When the building of the UNESCO-recognized world heritage site, the Rideau Canal was completed and opened in 1832, the thousands of stonemasons, Irish and French-Canadian were out of work. They looked elsewhere for employment while still remaining in their profession, hiring out to build town and country homes and buildings throughout the Ottawa Valley and beyond from the same stone excavated around Kingston, limestone from the Frontenac Axis, construed of rocks formed 1.35 to 1.06
billion years ago (Precambrian: middle to late Proterozoic age) and
then deformed and metamorphosed 900 million years ago.
Those heritage homes and buildings stand as beautifully designed and constructed today as they did in the mid-19th Century, with features reminiscent of British classical architecture, some of them incorporating Palladian windows and in the interiors panelling, along with other then-popular details including central staircases leading to a partial upper story with slanted ceilings echoing low roofs and rooms radiating out from the staircase, without a central hall feature such as we know them today. In the more modest of the home's rooms tend to be relatively small, but numerous. The wide pine floorboards feel warm and smooth underfoot.
We had the privilege of being guided through one of those homes on Saturday. We marvelled at the beauty of the deep window sills, a feature of stone buildings. The limestone exterior was beautifully dressed, the rooms, one leading into another without benefit of a connecting hallway, led us into another architectural era entirely, one pleasing to the eye and sensibly envisaged. One entire side of the house is blessed with a covered porch, with a roofline of its very own, beside which was a later addition; a roomy two-car garage.
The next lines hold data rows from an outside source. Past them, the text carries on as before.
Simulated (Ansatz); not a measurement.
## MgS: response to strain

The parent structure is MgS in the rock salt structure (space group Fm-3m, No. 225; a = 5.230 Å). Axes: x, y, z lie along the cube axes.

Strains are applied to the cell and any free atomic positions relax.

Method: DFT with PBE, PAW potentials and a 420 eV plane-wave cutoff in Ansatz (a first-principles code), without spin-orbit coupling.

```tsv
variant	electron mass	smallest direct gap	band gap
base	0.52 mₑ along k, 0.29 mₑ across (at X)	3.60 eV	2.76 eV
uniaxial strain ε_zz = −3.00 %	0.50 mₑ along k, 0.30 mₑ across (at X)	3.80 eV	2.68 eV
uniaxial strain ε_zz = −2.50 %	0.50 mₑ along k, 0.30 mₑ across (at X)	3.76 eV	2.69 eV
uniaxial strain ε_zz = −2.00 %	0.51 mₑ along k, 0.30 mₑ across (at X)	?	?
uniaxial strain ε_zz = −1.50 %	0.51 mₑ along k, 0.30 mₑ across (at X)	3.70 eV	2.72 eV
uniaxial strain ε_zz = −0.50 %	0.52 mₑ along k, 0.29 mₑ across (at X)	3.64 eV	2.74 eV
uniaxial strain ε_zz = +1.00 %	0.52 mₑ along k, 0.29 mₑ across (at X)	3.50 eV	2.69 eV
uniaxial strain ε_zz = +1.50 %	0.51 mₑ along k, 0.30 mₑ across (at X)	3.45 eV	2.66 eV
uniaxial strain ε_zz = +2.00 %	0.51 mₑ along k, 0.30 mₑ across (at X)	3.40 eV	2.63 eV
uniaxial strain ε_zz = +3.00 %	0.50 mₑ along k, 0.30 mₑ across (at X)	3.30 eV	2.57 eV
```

The first floor is comprised of a small, modernized kitchen, beyond which is a laundryroom and a powder room. From the kitchen there is direct access to a fairly large dining room and leading directly from it, the living room. In fact, entering from the front door the living room is on the right, the dining room on the left, and the kitchen beyond it. Off the living room is a study/office.
Upstairs, there is a large bathroom with all modern appliances suitable for up-to-date plumbing. At the head of the stairs there is a small, roomy area and radiating out from the staircase are three bedrooms, and a sitting room. The original panelling is beautiful, the interior is immaculate with fresh paint and period-appropriate wallpaper. And the rooms are furnished with pieces of furniture of the period that the house itself represents; some given to the couple owning the home by her parents, avid collectors of Canadiana a half-century earlier, and some since acquired.
In the back, beyond the house was a driveshed, where implements such as tractors are kept, necessities in managing an acreage of that size. The owners have been busy in the short time since they bought and moved into their heritage home, cutting walking trails through the nearby bush. Soon after moving in they had a white picket fence built around the front of the property, which sits adjacent a highway, and two minutes' drive from a small town. That the house sits on a large acreage comprised of fifty percent each bush and tillable land for a total of 70 acres, represents another vast bonus. The land, the watershed of the South Nation River is flat, resulting in a vast sky landscape.
Close by the house grow gigantic old honey-locusts, and nearby the house are also beautiful old flowering crab trees. Beyond, in the bush, which is likely of third-growth generation at the very least, poplars predominate, along with native buckthorn, cedars, wild grape vines, a proliferation of dogwood and maples; further off on other acreage of bush are where conifers have regenerated.
And oh yes, besides our daughter and her partner, our granddaughter lives there awaiting resumption of her university year in Toronto. There are also, on the exterior very large enclosures where eleven dogs, most of them now quite elderly, enjoy the out-of-doors when they're not being taken for walks on the acreage, using the newly-cut trails. Two cats live there as well.